The DRBC has scheduled a vote on the revised draft regulations on November 21, 2011 at a special meeting in Trenton, NJ. A vote to approve gas regulations would lift the current moratorium. If rules permitting gas drilling in the Basin are adopted, it is estimated that 15,000 to 18,000 gas wells could cover the four-state, 13,500 square mile Basin over the next 30 years. The Basin covers 2,300 square miles of New York, including portions of Broome, Chenango, Delaware, Schoharie, Greene, Ulster, Orange and Sullivan Counties. Water from the Delaware River Basin supplies New York City and Philadelphia—a total of over 15 million people—with their drinking water.
As noted in previous posts, the federal agencies overseeing the DRBC and the DRBC have been sued by New York Attorney General Eric Schneiderman and a group of environmental organizations for their failure to conduct a full environmental review of the proposed regulations under the National Environmental Policy Act (NEPA). On November 8, 2011, the AG issued the following statement in response to revised draft regulations:
“By issuing these modified draft regulations, the federal government continues to ignore New Yorkers’ concerns about the impact fracking may have on our environment, health and homes. Though modified, these regulations still lack the benefit of a full environmental impact study, which is required by law and dictated by common sense. Without it, the federal government does not have a complete understanding of the health and safety risks fracking poses, even as it stands to open up the Delaware River Basin to thousands of new gas wells. These regulations are both inadequate and illegal, and I will continue to use the full authority of my office to require that the federal government meet its clear legal obligation to fully study the environmental impacts of fracking in the Basin.”
Summary of the Revised Draft Regulations
The revised draft regulations provide that the use of any water source within the Basin for natural gas development activities must have Commission approval. The revised regulations require that project sponsors of all natural gas development projects located in the basin must obtain a Bulk Water Use and Management Approval (BWA) for each natural gas well pad and each project consisting of the hydrostatic testing of natural gas gathering lines or transmission lines.

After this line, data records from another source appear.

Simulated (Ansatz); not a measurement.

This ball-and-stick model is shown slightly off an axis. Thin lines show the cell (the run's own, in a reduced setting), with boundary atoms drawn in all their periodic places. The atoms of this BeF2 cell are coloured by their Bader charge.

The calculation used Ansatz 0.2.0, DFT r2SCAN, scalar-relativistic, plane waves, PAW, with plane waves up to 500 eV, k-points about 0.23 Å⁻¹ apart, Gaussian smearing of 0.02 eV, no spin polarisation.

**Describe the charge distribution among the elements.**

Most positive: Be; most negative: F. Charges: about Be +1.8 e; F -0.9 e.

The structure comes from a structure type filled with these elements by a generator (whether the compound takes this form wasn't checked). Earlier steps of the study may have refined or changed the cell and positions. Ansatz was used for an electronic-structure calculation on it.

A BWA must be in place before water from any source–whether inside or outside the Basin–is used for natural gas development activities in the Basin and before the project sponsor commences well pad construction (including initiation of site disturbance), or begins operation of a pre-existing natural gas well pad or natural gas well. “Natural gas development projects” is defined to include the construction and operation of all natural gas wells in the basin, regardless of the target geologic formation, whether a well is for production or exploration, and whether high-volume or low-volume hydraulic fracturing is contemplated. The revised regulations require pre- and annual post-construction groundwater sampling reports as a condition of the BWA for all natural gas well pad projects.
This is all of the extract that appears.